2) Chris Borland – Wisconsin

Borland doesn’t have preferred height, speed, and arm length, but he is all football player. He is an instinctive, relentless player, who is a consistent play maker.

Borland stands 5110 – 248 and runs a 4.82, but he is quick with very good body control and change of direction. He plays faster than he times because of his excellent anticipation. He reads and reacts very quickly and is consistently around the ball. He is an efficient tackler but will miss some because of his shorter arms.

In coverage, he can drop and close and shows very good receiver awareness. He is seldom out of position. He is used some to blitz and is productive when used because of his excellent timing.

While the 2014 Draft is considered strong, the inside linebacker class is weak. Because of this, Borland could go as high as the second round even though his measurables suggest otherwise.

3) Lamin Barrow – LSU

Barrow is an interesting prospect. He has good size (6016 – 237) with the frame to get a little bigger. He runs very well (4.64) and was one of the best testing linebackers at the combine. He has excellent explosion (35’’ – VJ, 10’3" – LJ) and moves well in tight quarters.

Linebackers have to be instinctive, and Barrow has top instincts. He has a knack for being around the ball and has excellent reactions. He has an impressive 195 tackles over the last two years. With his athleticism, he can play in coverage and matches up well against tight ends and running backs. He is also an effective pass rusher when used in that capacity.

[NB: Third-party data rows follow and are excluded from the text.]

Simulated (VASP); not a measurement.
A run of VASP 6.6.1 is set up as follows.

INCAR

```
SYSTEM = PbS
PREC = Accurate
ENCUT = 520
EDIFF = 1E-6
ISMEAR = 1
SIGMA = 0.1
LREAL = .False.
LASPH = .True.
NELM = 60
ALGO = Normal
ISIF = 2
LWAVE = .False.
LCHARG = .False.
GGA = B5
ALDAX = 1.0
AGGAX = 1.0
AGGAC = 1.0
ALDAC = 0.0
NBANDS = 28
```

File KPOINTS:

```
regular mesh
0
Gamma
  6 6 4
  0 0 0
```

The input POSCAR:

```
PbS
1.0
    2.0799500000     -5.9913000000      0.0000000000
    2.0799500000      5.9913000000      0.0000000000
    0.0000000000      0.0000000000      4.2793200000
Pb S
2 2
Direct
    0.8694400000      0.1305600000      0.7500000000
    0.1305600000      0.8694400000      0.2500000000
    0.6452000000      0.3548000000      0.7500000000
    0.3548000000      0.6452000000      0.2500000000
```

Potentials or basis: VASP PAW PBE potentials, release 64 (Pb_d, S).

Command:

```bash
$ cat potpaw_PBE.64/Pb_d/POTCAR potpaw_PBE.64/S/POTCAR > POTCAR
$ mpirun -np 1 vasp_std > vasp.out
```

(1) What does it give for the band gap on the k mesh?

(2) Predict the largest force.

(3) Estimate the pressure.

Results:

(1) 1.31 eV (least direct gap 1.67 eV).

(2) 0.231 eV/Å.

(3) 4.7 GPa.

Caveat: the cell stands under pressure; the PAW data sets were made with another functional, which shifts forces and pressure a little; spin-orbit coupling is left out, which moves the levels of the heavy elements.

Overall, like Mosley, Barrow can play in any scheme. In a 4-3, he can line up at Mike, Will, or Sam and in a 3-4, he can be the weak side inside linebacker. I have him graded as a third to fourth round player, but with the lack of many top inside ‘backers, he could go in the bottom of the second.

4) Max Bullough – Michigan State

Bullough has had a roller coaster ride the last year. He went from a projected premium round guy to a late rounder because of weight issues and a suspension. With a strong spring, he has moved back up near the premium area.

On 2012 tape, Bullough was a very impressive player. He was the leader of a strong Michigan State defense. He made all the defensive calls and was a top play maker. He played with speed and instincts and was consistently around the ball. On top of that, he is a very physical player who can shed and tackle.

In 2013, his play dropped off. He was noticeably heavier and slower. While he still made plays, he didn’t make the same plays he was making in 2012. At the East–West game he showed up at close to 270 and looked sluggish.

By the combine, he got his weight down to 249 and ran a 4.79. At his pro day, he ran even better (4.71) as well as running a 7.07 three-cone which is excellent for a big guy. 

There is no question that Bullough has the physical tools to be a good starting linebacker in the NFL. Why he was suspended needed to be addressed, and I’m sure it was with team scouts and coaches. Come draft day, I feel Max could get drafted as high as the third round. His best fit is in a 3-4, but he can be a Mike in a 4-3.

5) Shane Skov – Stanford

When I watched tape of Skov from 2013, I saw an instinctive, playmaking, physical linebacker. He showed the ability to stack and shed at the line of scrimmage and had excellent lateral quickness to make plays versus the outside run. Skov plays the game the way you want a linebacker to play.

At 6020 – 245, he has excellent size and plays with strength. He didn’t work out at the combine because of injury, nor did he workout at the Stanford pro day. Earlier this week, he reportedly ran in the 5.1 range for scouts. With that speed, his value drops big time!

This whole situation reminds me of a player in the 2010 draft. Brandon Spikes was a top ILB at Florida. He made plays all over the field. He played like a 4.65 player because of his great instincts but when it came to timing him, he couldn’t break 5.1. Spikes got drafted in the second round. Skov is similar. He plays fast and makes plays but can’t run for the stop watch. This will hurt where he gets drafted, but like Spikes, he will be a good NFL player. 

Follow Greg on Twitter @greggabe

NFP Inside Content. All Season.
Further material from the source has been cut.